If each of us ran a full costing system you would realize that you are not truly recovering your eBay and PayPal fees in your postage or delivery charges.
Example in point, you must cost the expense of the envelopes, the time to purchase your envelopes, complete, print and attach mailing labels, time and expense to take packages to Post Office etc.
Similarly, your costs in time to list items, answer emails etc. If you were paying employees to do this, their hourly rate would be factored into the cost so that you could arrive at a true 'per envelope' mailing cost and true management costs in running the business.
You may be calculating what your eBay and PayPal fees are and allocate a shipping charge sufficient to recover those fees but you are writing off other costs (some hard costs, some soft such as your personal time) at the same time.

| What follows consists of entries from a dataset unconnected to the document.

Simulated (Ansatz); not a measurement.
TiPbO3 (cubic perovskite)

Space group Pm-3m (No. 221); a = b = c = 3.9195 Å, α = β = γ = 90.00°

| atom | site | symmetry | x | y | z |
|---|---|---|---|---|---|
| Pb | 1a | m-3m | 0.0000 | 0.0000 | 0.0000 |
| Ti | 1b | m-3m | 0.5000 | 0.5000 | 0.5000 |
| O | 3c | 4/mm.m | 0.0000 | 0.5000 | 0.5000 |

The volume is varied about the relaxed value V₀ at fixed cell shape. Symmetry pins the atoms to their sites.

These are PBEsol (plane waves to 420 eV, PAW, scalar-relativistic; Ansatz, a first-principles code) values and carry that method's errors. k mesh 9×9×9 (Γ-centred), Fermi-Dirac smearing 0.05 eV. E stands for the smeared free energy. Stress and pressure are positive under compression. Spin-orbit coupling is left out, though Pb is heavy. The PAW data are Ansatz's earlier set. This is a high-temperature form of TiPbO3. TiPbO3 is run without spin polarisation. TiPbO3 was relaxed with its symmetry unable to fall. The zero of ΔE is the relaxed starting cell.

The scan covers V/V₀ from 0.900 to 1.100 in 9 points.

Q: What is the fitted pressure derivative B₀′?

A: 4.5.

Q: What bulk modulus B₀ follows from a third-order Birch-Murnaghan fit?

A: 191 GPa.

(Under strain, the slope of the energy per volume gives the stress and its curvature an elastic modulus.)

In the accounting world, marketing and finance costs (eBay and PayPal fees) should be something that you are covering in the selling price of your item. If you need to recover eBay and PayPal fees from shipping costs in order to make a profit from your selling price, then it is time to look for other items to sell, you are living on too tight a margin to make a buck unless selling hundreds of thousands of those items per month.
In the accounting world, you are supposed to charge GST on your shiping charges for goods sold within Canada, so ideally, subject to an audit, you could be liable for paying the Government 7% on that "padded" shipping amount that you charge your Canadian customers.
I just believe that you should always look at what you are selling and if you cant make a profit off of the selling price, move on and sell something different.
Just like in WorldCom or Northern Telecom, you can only play with the numbers so long before people realize that you arent making the profit you say you are.
In this case, we are only fooling ourselves by showing a profit from sales when we have to allocate some of the fees associated with selling the item to shipping charges.